BOGOTA – Colombia’s armed forces expelled five of its members and removed 20 others from their current duties over their suspected role in spying operations targeting the government’s peace process with the FARC guerrilla group.
Three officers, a non-commissioned officer and a patrolman, all members of the army or National Police and all implicated in the leaking of classified information, have been removed from active service, armed forces inspector general Vice Adm. Cesar Augusto Narvaez said.
Among those removed from their current duties are 10 officers, eight NCOs, a patrolman and a non-uniformed official, the inspector general said, adding that those individuals may be excluded from the intelligence branch if such action is deemed appropriate.
The decision comes after an armed forces probe into the involvement of soldiers and police in a military spying ring that was code named “Andromeda,” a separate illegal wiretapping operation headed by hacker Andres Sepulveda, and the leaking of secret intelligence documents, as well as the creation of a purported database with e-mails of politicians and journalists linked to the peace process.
Colombia’s Attorney General’s Office uncovered the Andromeda ring last February, finding that military intelligence operatives used a Bogota restaurant as a front for espionage activity.
The front operation intercepted the communications of the Colombian government’s representatives to peace talks in Havana with the Revolutionary Armed Forces of Colombia, or FARC, guerrilla group, left-wing politicians, and journalists.
“Andromeda was within the legal framework, in accordance with Colombia’s constitution, directives, regulations and the Manual for the Management of Informant Networks,” but control over the activities carried out was lacking, Narvaez said Friday in a press conference.
“The principle of secrecy, established by military intelligence for these types of activities, was not applied in the Andromeda (intelligence) front operation,” he said in a statement read to the press.
The investigation also found that members of the security forces took part in Sepulveda’s spying operation, which, according to the AG’s office, was aimed at sabotaging the talks.
Sepulveda served as social media manager for the campaign of 2014 Colombian presidential candidate Oscar Ivan Zuluaga, a close ally of former President Alvaro Uribe, a hard-liner and staunch opponent of the peace talks.

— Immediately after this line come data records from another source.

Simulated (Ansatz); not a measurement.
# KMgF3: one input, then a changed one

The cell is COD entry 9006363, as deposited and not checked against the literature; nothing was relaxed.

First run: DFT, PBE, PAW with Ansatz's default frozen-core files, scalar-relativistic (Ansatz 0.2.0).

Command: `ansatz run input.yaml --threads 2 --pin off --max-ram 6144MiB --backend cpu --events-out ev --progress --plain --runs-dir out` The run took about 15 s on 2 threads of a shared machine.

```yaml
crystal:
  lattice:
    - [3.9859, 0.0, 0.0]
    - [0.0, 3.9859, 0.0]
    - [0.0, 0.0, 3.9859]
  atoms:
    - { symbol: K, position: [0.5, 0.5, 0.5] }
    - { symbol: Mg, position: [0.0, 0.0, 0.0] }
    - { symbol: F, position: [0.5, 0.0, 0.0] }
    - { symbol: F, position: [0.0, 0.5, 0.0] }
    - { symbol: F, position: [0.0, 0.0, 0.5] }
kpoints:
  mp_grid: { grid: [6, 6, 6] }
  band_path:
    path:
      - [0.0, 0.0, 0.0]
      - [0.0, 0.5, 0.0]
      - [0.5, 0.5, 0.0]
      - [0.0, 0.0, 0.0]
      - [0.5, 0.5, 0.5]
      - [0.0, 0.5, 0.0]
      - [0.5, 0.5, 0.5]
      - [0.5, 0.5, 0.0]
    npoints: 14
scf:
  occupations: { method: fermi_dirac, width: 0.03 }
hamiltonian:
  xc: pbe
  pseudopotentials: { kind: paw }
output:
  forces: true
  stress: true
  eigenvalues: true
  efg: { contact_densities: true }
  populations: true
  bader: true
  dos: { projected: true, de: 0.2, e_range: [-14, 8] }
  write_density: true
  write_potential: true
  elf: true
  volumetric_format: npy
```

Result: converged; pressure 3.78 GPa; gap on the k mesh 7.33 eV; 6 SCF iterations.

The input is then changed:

“Two army non-commissioned officers and a National Police patrolman are suspected of directly or indirectly delivering classified information to Mr. Andres Sepulveda, prompting the Attorney General’s Office to issue a warrant for their arrest,” Narvaez said.
The case of the alleged computer hacker, currently in custody, was discovered in May during the presidential race, which ended with incumbent President Juan Manuel Santos defeating Zuluaga in a runoff.
Military investigators also probed the alleged existence of a military database said to contain the e-mails of 500 Colombian and international journalists and apparently created without the knowledge or authorization of the top military brass.
Narvaez said that “to date no evidence has been found” that such a database was compiled.